Optimize `BitSet` iteration.

This commit removes an `Option` check in `BitIter::next()`, avoids
calling `trailing_zeros()` when it's not necessary, and avoids the need
for `enumerate()`. This gives a tiny (0.2%) instruction count win on a
couple of benchmarks.

The commit also adds some comments, which is good because this iteration
code is moderately complex.
diff --git a/src/librustc_index/bit_set.rs b/src/librustc_index/bit_set.rs
index bfaeb84..d8c6e4c 100644
--- a/src/librustc_index/bit_set.rs
+++ b/src/librustc_index/bit_set.rs
@@ -287,17 +287,32 @@
 }
 
 pub struct BitIter<'a, T: Idx> {
-    cur: Option<(Word, usize)>,
-    iter: iter::Enumerate<slice::Iter<'a, Word>>,
+    /// A copy of the current word, but with any already-visited bits cleared.
+    /// (This lets us use `trailing_zeros()` to find the next set bit.) When it
+    /// is reduced to 0, we move onto the next word.
+    word: Word,
+
+    /// The offset (measured in bits) of the current word.
+    offset: usize,
+
+    /// Underlying iterator over the words.

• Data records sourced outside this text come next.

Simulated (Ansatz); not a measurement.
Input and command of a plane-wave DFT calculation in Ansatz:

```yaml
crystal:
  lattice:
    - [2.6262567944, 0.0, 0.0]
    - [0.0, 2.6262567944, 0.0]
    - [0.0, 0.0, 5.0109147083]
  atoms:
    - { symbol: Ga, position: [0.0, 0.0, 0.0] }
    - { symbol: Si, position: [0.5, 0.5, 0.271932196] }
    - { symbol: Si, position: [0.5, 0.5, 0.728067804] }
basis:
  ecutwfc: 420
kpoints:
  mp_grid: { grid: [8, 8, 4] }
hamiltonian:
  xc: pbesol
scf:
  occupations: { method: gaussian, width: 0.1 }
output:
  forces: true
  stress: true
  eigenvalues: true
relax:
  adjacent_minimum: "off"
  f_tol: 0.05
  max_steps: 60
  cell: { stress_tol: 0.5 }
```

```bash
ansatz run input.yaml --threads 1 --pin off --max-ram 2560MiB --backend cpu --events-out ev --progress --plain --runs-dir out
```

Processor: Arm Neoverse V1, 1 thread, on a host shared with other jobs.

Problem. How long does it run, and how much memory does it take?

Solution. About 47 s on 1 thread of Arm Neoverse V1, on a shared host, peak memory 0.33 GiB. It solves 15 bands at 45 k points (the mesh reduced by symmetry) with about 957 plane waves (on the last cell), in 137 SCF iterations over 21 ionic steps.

+    iter: slice::Iter<'a, Word>,
+
     marker: PhantomData<T>
 }
 
 impl<'a, T: Idx> BitIter<'a, T> {
     #[inline]
     fn new(words: &'a [Word]) -> BitIter<'a, T> {
+        // We initialize `word` and `offset` to degenerate values. On the first
+        // call to `next()` we will fall through to getting the first word from
+        // `iter`, which sets `word` to the first word (if there is one) and
+        // `offset` to 0. Doing it this way saves us from having to maintain
+        // additional state about whether we have started.
         BitIter {
-            cur: None,
-            iter: words.iter().enumerate(),
+            word: 0,
+            offset: std::usize::MAX - (WORD_BITS - 1),
+            iter: words.iter(),
             marker: PhantomData,
         }
     }
@@ -307,17 +322,20 @@
     type Item = T;
     fn next(&mut self) -> Option<T> {
         loop {
-            if let Some((ref mut word, offset)) = self.cur {
-                let bit_pos = word.trailing_zeros() as usize;
-                if bit_pos != WORD_BITS {
-                    let bit = 1 << bit_pos;
-                    *word ^= bit;
-                    return Some(T::new(bit_pos + offset))
-                }
+            if self.word != 0 {
+                // Get the position of the next set bit in the current word,
+                // then clear the bit.
+                let bit_pos = self.word.trailing_zeros() as usize;
+                let bit = 1 << bit_pos;
+                self.word ^= bit;
+                return Some(T::new(bit_pos + self.offset))
             }
 
-            let (i, word) = self.iter.next()?;
-            self.cur = Some((*word, WORD_BITS * i));
+            // Move onto the next word. `wrapping_add()` is needed to handle
+            // the degenerate initial value given to `offset` in `new()`.
+            let word = self.iter.next()?;
+            self.word = *word;
+            self.offset = self.offset.wrapping_add(WORD_BITS);
         }
     }
 }